Opinion
No. 929 KAH 06-02828.
September 28, 2007.
Appeal from a judgment of the Supreme Court, Wayne County (Stephen R. Sirkin, A.J.), entered September 5, 2006 in a habeas corpus proceeding. The judgment dismissed the petition.
D.J. J.A. CIRANDO, ESQS., SYRACUSE (ROBERT H. MIDDLEMISS OF COUNSEL), FOR PETITIONER-APPELLANT.
ANDREW M. CUOMO, ATTORNEY GENERAL, ALBANY (JENNIFER GRACE MILLER OF COUNSEL), FOR RESPONDENT-RESPONDENT.
Before: Present — Hurlbutt, J.P., Gorski, Lunn, Fahey and Peradotto, JJ.

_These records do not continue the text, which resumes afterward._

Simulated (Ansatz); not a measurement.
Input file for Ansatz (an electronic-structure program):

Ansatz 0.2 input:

It is hereby ordered that the judgment so appealed from be and the same hereby is unanimously affirmed without costs.
Memorandum: Petitioner commenced this proceeding seeking habeas corpus relief on the ground that he did not receive a written final declaration of delinquency in accordance with Executive Law § 259-i (3) (d) (iii) and 9 NYCRR 8004.3 (g) upon being charged with and convicted of a felony while on parole. We reject the contention of petitioner that he had a due process right to receive the final written declaration of delinquency when his parole was revoked and he was reincarcerated upon being charged with and convicted of the new crime ( see Morrissey v Brewer, 408 US 471, 490; see also People ex rel. Harris v Sullivan, 74 NY2d 305, 310). "Inherent in a new felony conviction is the fact that a parole violation was sustained" ( Matter of O'Quinn v New York State Bd. of Parole, 132 Misc 2d 92, 95). Upon his conviction of a new crime, petitioner's parole was automatically revoked by operation of law ( see Matter of Thompson v New York State Div. of Parole, 171 AD2d 909), and respondent had "a continuing, nondiscretionary, ministerial duty" to recalculate the maximum expiration date of petitioner's sentence ( People ex rel. Melendez v Bennett, 291 AD2d 590, 591, lv denied 98 NY2d 602; see Matter of Cruz v New York State Dept. of Correctional Servs., 288 AD2d 572, 573, appeal dismissed 97 NY2d 725).